Running Virtual Instances¶
It may be advantageous to run multiple separate PowerDNS installations on a single host, for example to make sure that different customers cannot affect each others zones. PowerDNS fully supports running multiple instances on one host.
To generate additional PowerDNS instances, create a pdns-NAME.conf
in your configuration directory (usually /etc/powerdns), where
NAME is the name of your virtual configuration.
Following one of the following instructions, PowerDNS will read its
configuration from the pdns-NAME.conf instead of pdns.conf.
Starting virtual instances with Sysv init-scripts¶
Symlink the init.d script pdns to pdns-NAME, where NAME is
the name of your virtual configuration.
Warning
NAME must not contain a ‘-’ as this will confuse the script.

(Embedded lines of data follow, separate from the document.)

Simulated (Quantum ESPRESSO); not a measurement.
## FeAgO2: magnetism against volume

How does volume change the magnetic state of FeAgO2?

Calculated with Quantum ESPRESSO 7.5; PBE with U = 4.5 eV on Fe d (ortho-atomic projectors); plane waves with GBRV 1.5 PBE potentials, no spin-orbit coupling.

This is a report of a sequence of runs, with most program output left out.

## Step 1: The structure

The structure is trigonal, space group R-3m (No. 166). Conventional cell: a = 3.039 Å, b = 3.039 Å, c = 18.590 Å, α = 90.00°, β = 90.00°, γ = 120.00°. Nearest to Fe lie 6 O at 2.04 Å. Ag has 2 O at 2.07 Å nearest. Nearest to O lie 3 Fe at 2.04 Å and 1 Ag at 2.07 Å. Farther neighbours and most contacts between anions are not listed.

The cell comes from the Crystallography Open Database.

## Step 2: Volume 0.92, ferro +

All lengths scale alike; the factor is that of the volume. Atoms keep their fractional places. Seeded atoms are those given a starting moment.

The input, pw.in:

Internally, the init script calls the binary with the
config-name option set to name,
setting in motion the loading of separate configuration files.
When you launch a virtual instance of PowerDNS, the pid-file is saved
inside socket-dir as pdns-name.pid.
Warning
Be aware however that the init.d force-stop will kill all PowerDNS instances!
Starting virtual instances with systemd¶
With systemd it is as simple as calling the correct service instance.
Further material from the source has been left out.